Lost in Translation

I was up for the better part of the night trying to figure out the real reason I don’t respond in the same way to translated poetry. I am always just a little disappointed, even when it is wonderfully done. I realized it is not the translation. It is the fact that I know something is different. I know what it was “supposed to” be like, and anything else is just not the same.
And then there is the richness in vocabulary. The English language is very versatile allowing you to pick from dozens of words to create meaning, elide meaning, allude to meaning, and basically waltz around a subject to your heart’s content, never directly stating the obvious. Other languages don’t always allow this. There aren’t as many words. Romanian, for example, has speckles of beauty, but for the most part is a sturdy language, raw and unassuming. And within that rawness is the beauty. In translation it becomes beautiful, but altered. The words become ornamented and refined… but diluted.
The original is gritty, but reaches sophistry in a different way. It stuns with observation, plainly exposing itself and its subject. Sometimes it becomes almost uncomfortable to bear, hence my reactions. And the fact that I can’t get those poems out of my head.
It is also why I like poetry in English that does the same thing. Those poems that don’t rely on tricks to sound and look pretty, but rather touch nerves with words. And I am willing to bet that if some of my favorite English poems were translated, they would lose something too. I suppose they would lose their ambience.

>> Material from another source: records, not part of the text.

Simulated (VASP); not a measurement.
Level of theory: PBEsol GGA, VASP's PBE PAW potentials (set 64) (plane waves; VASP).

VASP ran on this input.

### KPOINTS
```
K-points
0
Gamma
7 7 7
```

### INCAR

At some point in the middle of the night I realized I associate poetry in different languages with different adjectives. English poetry is ambient. Romanian is raw. French is playfully direct. German is functional. Italian is indirect. (Unfortunately I don’t understand enough Spanish to have an adjective for what I feel the language does). This is how I see these languages moving, how their poets pick their words, and what those words achieve.
So when I read Eminescu translated, and I felt a lack… of something… it was just the normal flow of language as it changes from one mode, one adjective, to another. A translator cannot perform pure alchemy on words, raw cannot fully be transformed into ambient , any more than functional into indirect, or any other combination.